How did you get started? What was it like being a young graffiti artist on the streets of Paris?
I lived in the south suburbs of Paris. With school friends, I used to practice skateboarding and go to Parisian spots sometimes. At 13 years old, I started to write skate brands on walls and quickly found myself a tag name. It was in 1989—I didn’t have magazines or books about graffiti, and I didn’t have a camera either. I used to watch tags in the streets and fill-in along the tracks. We counted on our memories and older friends who had more knowledge than us.
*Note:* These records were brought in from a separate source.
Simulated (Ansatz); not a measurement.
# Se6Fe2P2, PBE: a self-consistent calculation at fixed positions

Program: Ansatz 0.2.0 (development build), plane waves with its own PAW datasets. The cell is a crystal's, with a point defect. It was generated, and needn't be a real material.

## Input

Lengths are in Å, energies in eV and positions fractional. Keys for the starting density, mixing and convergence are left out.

At this point, I wasn’t interested by art or comics, and I was bad at drawing—I just liked to draw whack letters on tables. I did my first color graffiti along the track side of the D-line one Saturday afternoon. We stole some chalk sticks at school for sketching on the wall and a rich kid we knew bought spray cans for us. We used to do tags, but we didn’t know how to do a fill in. During this period, the level evolution was so slow—at least for me. We never paid our friend back, either. A few years after, the first spray shop opened with affordable prices. So we started to do fill-ins regularly with my friend, Legz.

Installation view of Pablo Cots’s “Dapper Café”

Did you go to art school or are you self-taught?
When I was 15, I met with a few writers in Paris and they brought me to an art school open house. It was kind of a revelation because I wasn’t interested in anything yet. [During that time] all I was interested in was listening to rap, doing graffiti, and skateboarding. I told my art teacher that I wanted to go to an art school, but a few months later, I missed the entrance tests. So I started to learn how to draw, and the year after, I went to a Parisian graphic design high school, met other writers, and saw other styles of drawings. For the first time, I was engaged with my teachers and interested in going to school. After high school, I went to a graphic design college and then left for the Beaux-Arts of Paris for fine arts. I graduated in 2005. Obviously, people can be artists without art school, but for myself, it was really helpful.

France has always been a powerhouse of the global graffiti scene—what was the graffiti scene like back then?
Back in the day, we needed to be resourceful because it was pretty new—almost the beginning—especially in the suburbs. For example, some old writers knew where to steal fat caps, good ink—leather dye—good refill-in markers… They wanted to sell us fat caps! One of them always wore it as a necklace. Anyway, we used to search in supermarkets and open all kinds of spray cans like cleaners, deodorant… When we’d find a fat cap, we’d be so proud. We were the graffiti goonies. We used to search skate spots, like parkings, old factories, industrial areas. We tried to draw letters, and in high school, every week, we’d paint a wall. I wasn’t a big vandal—I did most of my graffiti in wastelands.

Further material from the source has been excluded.